We've been exploring over the past few weeks the life of Mary, the mother of Jesus. We've looked at the gospel through her eyes and looked at her life through the filter of the hero's journey, made popular by Joseph Campbell and his many disciples, among them George Lucas, the creator of Star Wars. The hero's journey is a template that helpfully organizes most epic adventures, and Mary's experience is no different. Perhaps, in a way, neither is our own experience.
Mary's joy over Jesus' birth is interrupted by the prophecy of Simeon, who warns her that one day he will suffer and she will be devastated. The entire telling of her story and his sits in the shadow of this prophecy, but life must go on, and it does for them both. Last week we saw Jesus enter public ministry, and saw the personal and social trials and travails that this move created for his mother. This week we both their hero's journeys fulfilled in very different ways. But the path necessarily takes them through the shadow of death.
I'm currently reading Dietrich Bonhoeffer's Letters and Papers from Prison, which include a great deal of correspondence between him and his parents. Bonhoeffer's imprisonment led eventually to his death; I don't yet know what ultimately happened to his parents, but along the way their own life was shaped by his persecution. So it is with us; at Christmas we are reminded that Jesus bound himself to us to live in solidarity with the trials of the human experience, but we're also reminded that when we bind ourselves to him--for our own benefit--we are necessarily binding ourselves to his passion.

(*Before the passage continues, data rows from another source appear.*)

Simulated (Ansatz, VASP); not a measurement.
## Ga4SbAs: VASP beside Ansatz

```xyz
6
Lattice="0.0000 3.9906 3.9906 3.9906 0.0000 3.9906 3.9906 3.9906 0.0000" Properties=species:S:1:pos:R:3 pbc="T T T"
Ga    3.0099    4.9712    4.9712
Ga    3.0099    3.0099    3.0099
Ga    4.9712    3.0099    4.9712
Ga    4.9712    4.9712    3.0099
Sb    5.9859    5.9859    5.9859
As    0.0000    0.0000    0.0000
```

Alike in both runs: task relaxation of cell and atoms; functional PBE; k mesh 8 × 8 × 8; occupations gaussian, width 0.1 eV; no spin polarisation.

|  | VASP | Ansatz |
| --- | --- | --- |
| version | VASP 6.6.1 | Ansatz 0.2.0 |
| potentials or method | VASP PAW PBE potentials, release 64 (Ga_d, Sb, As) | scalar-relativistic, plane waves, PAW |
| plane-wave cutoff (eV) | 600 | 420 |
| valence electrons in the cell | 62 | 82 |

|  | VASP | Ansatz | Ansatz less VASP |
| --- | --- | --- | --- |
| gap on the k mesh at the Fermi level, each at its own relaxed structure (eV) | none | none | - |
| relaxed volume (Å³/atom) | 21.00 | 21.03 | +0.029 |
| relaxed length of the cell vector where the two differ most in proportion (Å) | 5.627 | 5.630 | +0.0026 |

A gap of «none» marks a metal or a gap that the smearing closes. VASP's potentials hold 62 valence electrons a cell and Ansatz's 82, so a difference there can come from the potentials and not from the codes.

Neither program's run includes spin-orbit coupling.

This week, think about the moments of hardship that have defined your life in various ways. Think of how a mother bears her children not only during pregnancy but during all the hardships that they endure. Think of how in many ways God is like a mother, bearing with us and carrying us through the "many dangers, toils and snares" that enter our lives through our acts of nobility and through our acts of foolishness. Think of the words of the prophet Isaiah: "Surely he has borne our iniquities." Embrace and celebrate the mother-love of God this week.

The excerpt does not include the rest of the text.